To Catch a Cheat
The pressure is on for schools to raise test scores. Some, it seems, are willing to resort to anything.

Peg Tyre:

For a while it seemed as though Forest Brook High School in Houston was a shining example of school reform. In 2005, after years of rock-bottom test scores, results shot up: 95 percent of eleventh graders passed the state science test. Administrators praised the hard work of the teachers. The governor awarded the school a $165,000 grant. But that same year, the Texas Education Agency hired a company called Caveon Test Security to ensure that the state’s standardized-test results were valid. Caveon—along with an investigative series by The Dallas Morning News—found a host of irregularities at Forest Brook. The state eventually cleared the school’s administrators but made sure last year’s testing was monitored by an outside agency. The scores at Forest Brook plunged Last year, only 39 percent passed science.
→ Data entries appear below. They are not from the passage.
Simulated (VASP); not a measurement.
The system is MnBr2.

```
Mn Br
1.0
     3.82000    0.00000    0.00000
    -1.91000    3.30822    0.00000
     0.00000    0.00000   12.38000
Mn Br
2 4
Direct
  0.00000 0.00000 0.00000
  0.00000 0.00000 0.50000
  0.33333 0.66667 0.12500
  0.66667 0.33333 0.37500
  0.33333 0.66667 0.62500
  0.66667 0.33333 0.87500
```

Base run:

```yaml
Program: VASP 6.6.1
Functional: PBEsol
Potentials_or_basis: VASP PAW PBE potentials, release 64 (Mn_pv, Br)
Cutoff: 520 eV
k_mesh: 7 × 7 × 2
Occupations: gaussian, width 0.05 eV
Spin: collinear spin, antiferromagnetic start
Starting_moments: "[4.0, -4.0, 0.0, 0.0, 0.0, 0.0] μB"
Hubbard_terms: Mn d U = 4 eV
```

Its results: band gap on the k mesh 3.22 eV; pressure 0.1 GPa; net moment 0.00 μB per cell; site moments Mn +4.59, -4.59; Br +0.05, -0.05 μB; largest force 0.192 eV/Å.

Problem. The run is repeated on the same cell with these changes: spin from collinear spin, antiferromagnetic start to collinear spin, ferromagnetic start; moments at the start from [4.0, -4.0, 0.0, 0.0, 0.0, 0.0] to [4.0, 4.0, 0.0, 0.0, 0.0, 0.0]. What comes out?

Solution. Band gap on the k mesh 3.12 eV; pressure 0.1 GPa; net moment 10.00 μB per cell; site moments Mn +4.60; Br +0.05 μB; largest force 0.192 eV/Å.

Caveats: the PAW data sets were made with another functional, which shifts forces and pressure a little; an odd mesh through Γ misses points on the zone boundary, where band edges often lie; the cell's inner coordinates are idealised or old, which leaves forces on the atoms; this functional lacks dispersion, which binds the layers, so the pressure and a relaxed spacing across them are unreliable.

It’s a jarring but common story. While there have always been students who crib an answer or two, lately teachers, principals and school administrators are being snared for gaming—and sometimes outright cheating on—standardized tests. Under the six-year-old federal education-reform law No Child Left Behind, scores on statewide exams have become the single yardstick by which school success is measured. Struggling schools are being penalized—and some are even slated to be taken over if tests scores fail to rise. Teachers are under pressure to show that kids are learning more, and if they do that, even by fudging the results they can help their borderline school survive. Nowhere is that pressure more intense than Texas, the state that was the incubator for the federal law. In 2005, Caveon found that 700 public schools had suspicious test scores—and though all but a few schools were cleared, the state education commissioner resigned amid the controversy and new testing regulations were put in place.